18 How to Set Thread Pool Size

18 How to set thread pool size #

Hello, I am Liu Chao.

Do you remember in Lesson 16 when I mentioned that setting the thread count of a thread pool too high will lead to intense thread competition? Today, let me add that if the thread count is set too low, the system will also fail to fully utilize computer resources. So how do we set it without affecting system performance?

In fact, there are methods to set the thread pool, it is not determined by simple estimation. Today, let’s take a look at what calculation methods can be reused and what relationships exist between the parameters in the thread pool.

Thread Pool Principle #

Before we start optimizing, let’s take a look at the implementation principle of a thread pool, which will help you better understand the content that follows.

In the thread model of HotSpot VM, Java threads are mapped one-to-one to kernel threads. When Java uses threads to execute programs, a kernel thread needs to be created. When the Java thread is terminated, the corresponding kernel thread will also be recycled. Therefore, the creation and destruction of Java threads will consume certain computer resources, thus increasing the performance overhead of the system.

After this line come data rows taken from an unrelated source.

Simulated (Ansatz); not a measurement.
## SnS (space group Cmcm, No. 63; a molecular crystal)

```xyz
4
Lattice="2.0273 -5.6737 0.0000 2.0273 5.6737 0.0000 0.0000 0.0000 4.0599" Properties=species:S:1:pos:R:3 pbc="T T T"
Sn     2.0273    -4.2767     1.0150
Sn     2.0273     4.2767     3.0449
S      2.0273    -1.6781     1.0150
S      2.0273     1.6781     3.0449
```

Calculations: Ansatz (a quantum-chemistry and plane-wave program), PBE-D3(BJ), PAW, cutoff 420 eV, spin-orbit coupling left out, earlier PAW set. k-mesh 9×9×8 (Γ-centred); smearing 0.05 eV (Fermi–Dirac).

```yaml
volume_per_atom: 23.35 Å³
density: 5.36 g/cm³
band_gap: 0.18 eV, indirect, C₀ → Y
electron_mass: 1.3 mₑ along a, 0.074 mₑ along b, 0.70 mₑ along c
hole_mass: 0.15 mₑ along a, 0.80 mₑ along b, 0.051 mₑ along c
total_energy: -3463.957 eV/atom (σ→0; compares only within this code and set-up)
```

In addition, creating a large number of threads also brings performance issues to the system, because both memory and CPU resources will be competed for by threads. If not handled properly, problems such as memory overflow and CPU overload may occur.

To solve the above two types of problems, Java provides the concept of a thread pool. For business scenarios where threads are frequently created, the thread pool can create a fixed number of threads, and at the operating system level, lightweight processes will map these threads to the kernel.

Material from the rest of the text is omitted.